Logan O’Connor’s heater, special teams rolling and other takeaways from Avalanche’s win



DENVER — Avalanche coach Jared Bednar is happy with his team’s results, but he knows there’s plenty for Colorado to clean up, too.

“It’s nowhere near as good as we can play,” he said after Colorado’s 6-4 win against Carolina on Saturday. “We’re going to keep pushing to get as quick as we can to get to the top of our game.”

The team has started games slow early in the season, and its defensive habits aren’t perfect yet. But the Avalanche are 5-0-0 and have shown plenty of reason for optimism. Their star players can go head-to-head with anyone in the league, and newly acquired depth pieces have fit in nicely.

Carolina gave Colorado a scare when it took a 3-2 lead in the second period Saturday, but from then on it was all Avalanche.
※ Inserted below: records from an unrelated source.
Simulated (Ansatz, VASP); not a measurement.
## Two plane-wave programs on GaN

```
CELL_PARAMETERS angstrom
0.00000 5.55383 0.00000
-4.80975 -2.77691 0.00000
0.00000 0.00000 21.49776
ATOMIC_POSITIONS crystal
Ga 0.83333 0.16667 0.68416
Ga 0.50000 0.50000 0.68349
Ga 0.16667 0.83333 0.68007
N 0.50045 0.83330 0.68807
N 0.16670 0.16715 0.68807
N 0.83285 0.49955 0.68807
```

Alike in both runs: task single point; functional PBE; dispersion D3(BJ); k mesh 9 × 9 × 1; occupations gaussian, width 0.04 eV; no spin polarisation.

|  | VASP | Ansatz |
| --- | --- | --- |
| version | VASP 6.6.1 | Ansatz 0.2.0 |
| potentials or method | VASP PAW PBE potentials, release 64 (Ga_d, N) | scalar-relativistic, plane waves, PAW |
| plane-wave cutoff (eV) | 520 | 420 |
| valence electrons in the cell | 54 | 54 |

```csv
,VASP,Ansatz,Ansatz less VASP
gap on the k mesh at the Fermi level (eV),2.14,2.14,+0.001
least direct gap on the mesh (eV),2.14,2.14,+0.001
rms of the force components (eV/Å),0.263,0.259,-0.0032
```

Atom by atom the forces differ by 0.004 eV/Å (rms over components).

“We were missing assignments on the defensive side of it, giving up too many scoring chances, taking penalties,” Bednar said. “I think we finally woke up a little bit.”

And the woken-up Avalanche are a scary sight for opponents. They scored four goals in a row to end the period and take a commanding 6-3 lead. All of their goals came from different players.

Down injured goalie Frederik Andersen, center Sebastian Aho, winger Andrei Svechnikov and defenseman Brett Pesce, Carolina didn’t dress the roster that’s expected to make them a Stanley Cup contender. The Hurricanes aren’t playing like the defensively sound team they likely will be by season’s end. But scoring six times on a perennial playoff team speaks to the firepower on Colorado’s roster, and the goals coming from a variety of lines speaks to its depth.

Here are a few main takeaways from the Saturday evening showdown:


O’Connor makes history

Few players in the NHL are more potent right now than Logan O’Connor when the Avalanche are down a man. For the third consecutive game, he used his speed to create a breakaway and score a short-handed goal.

“It’s awesome,” said Fredrik Olofsson, one of O’Connor’s linemates and a fellow penalty killer. ‘But it’s nothing new. We see his speed every day. Well-deserved. That’s something guys are going to have to look out for. He’s got that pace to his game. He’ll keep you on your toes.”

Dave Reid holds the record for most consecutive games with a short-handed goal (four games, 1990). O’Connor joins a list of six others who have done it in three games in a row. Only Mike Richards (2009) and Joe Sakic (1998) have accomplished that in the past 30 years.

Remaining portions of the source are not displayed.